7 Reasons to Run Away (From Society) opens with a bearded slacker adult son being awoken by his concerned parents. Despite the hour, they need to talk to him about something and it cannot wait.
Their story begins with his conception. He learns his father did not pull out quickly enough and he was an accidental pregnancy. Then he learns that they wanted to abort him but his grandfather saved him from that fate. Upon being born, his parents next tried to drown him in a pool. Again his grandfather intervened. In fact, he may not remember it, but his grandfather actually raised him until he was four. But he raped him the whole time and made videos of it. Nevertheless, he made it into adulthood. The final secret his parents reveal is their plan to help out the world by finally murdering him as they intended all those years ago. And they do. Then they discuss whether to sell his corpse for sex or food.
Oh no, wait. The film actually begins with a Buñuel quote (“I’m tired of symmetry” from The Phantom of Liberty). THEN it shows this guy getting murdered by his parents.
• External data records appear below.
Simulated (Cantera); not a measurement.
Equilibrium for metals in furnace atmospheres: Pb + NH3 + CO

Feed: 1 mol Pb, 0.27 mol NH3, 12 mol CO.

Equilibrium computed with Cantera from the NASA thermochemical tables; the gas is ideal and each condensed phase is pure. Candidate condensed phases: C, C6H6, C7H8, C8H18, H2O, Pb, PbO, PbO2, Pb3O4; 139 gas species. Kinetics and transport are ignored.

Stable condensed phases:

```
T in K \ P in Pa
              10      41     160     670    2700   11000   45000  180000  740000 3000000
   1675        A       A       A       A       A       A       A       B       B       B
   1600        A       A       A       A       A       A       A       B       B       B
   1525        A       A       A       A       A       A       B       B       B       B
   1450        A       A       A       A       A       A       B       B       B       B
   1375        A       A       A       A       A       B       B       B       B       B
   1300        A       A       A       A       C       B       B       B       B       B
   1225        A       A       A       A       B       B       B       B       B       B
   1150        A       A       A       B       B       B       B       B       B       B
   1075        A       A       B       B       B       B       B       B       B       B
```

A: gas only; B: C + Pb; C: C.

And that’s 7 Reasons to Run Away (From Society) in a nutshell. The film offers seven funny, mean-spirited vignettes of insanity, each engaging a facet of society in interesting, unexpected ways. There’s “Order” for instance, in which a trio of people realize they no longer know what number comes after six. And then there is “Property” which focuses on a professional woman being shown an apartment featuring a dead body blatantly dangling from a noose, The opening example I used is from the “Family” segment.
There are seven reasons, but only three directors, Esteve Soler, Gerard Quinto, and David Torres, working with stage material by Solar. The film is just about perfect for festival exhibition, but I’m not certain what kind of life it has afterward - though who knows, except for a brief epilogue, maybe Netflix could wack this into a series of seven brief episodes and call it a series. The three directors are curious, as the entirety of 7 Reasons feels of a piece, indicating the supreme role offered Sole’s writing.
Which is probably as it should be. This is very much a writer’s movie, filled with great lines and unexpected left turns and total dismissals of reality for the sake of metaphor. Having said that, it looks good and is extremely well-acted, even though no one is doing any heavy lifting on any of those scores. It’s neither an actor’s showcase nor a good fit for memorable visuals, just a devoted arena for absurdity played straight both in front of and behind the camera. If that sounds intriguing, and you like your comedy about as black as it gets, you should definitely consider leaving society and tracking the film down.